Today’s writing prompt is, “What do people incorrectly assume about you?” The title of this piece clearly states my first reaction to the question. And, while the title is a bit tongue in cheek, there is some truth in it.
I have realized over the years that few people have the true gift of discernment. We think we do, but that is our ego and life experience getting in the way of our reason. Take my case, for example. I do not claim to be the human equivalent of a chameleon, but presenting the right image for the circumstances became critical early in my life.
The details of that learning experience are not important in this setting. They are part of a much longer manuscript that may or may not be published one day, but the outcome is what matters here. As a child, there were times when blending in saved me from being hurt or having to hurt someone.
As a police officer, I learned how to project the persona necessary to control a situation: professionalism, aggression, or empathy. Later in life, as a public speaker and life coach, I had to gain the trust of clients or groups by projecting the image necessary to get the message across.
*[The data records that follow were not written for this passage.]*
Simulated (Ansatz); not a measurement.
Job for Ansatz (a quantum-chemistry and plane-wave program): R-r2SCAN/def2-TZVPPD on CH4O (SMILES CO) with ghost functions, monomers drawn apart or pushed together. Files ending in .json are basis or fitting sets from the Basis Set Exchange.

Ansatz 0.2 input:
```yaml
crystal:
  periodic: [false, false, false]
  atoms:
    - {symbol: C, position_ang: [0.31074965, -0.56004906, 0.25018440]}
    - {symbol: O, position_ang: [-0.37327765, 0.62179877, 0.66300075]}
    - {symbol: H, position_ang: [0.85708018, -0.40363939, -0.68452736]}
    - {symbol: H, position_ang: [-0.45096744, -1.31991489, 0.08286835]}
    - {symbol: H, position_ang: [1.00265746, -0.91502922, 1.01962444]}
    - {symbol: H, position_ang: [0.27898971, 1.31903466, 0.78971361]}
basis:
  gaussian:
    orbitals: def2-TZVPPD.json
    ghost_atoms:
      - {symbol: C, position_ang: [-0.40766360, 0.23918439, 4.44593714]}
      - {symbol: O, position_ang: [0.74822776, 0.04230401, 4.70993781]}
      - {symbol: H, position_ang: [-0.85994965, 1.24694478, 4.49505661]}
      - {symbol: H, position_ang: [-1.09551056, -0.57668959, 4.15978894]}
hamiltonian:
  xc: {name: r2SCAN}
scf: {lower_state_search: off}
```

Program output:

So, in answer to this prompt. Some people assume I am aloof and a bit of a pseudo-intellectual. Some think I am the sarcastic jokester who spends much of his time finding ways to make people laugh. Others think I am a caring friend who will be there when they need help to move a couch, mourn a loved one, or plot revenge on the jerk who hurt them. Finally, people passing me on the street or in a store may see an older, overweight white guy they may want to avoid because of the scowl on his face.
You know what? Sometimes their perceptions are correct. I can get a bit full of myself. I do love to drop the one-liner that leaves the dinner table stunned for a second before they start laughing. I will drop everything, except my ice cream, to help a friend in need.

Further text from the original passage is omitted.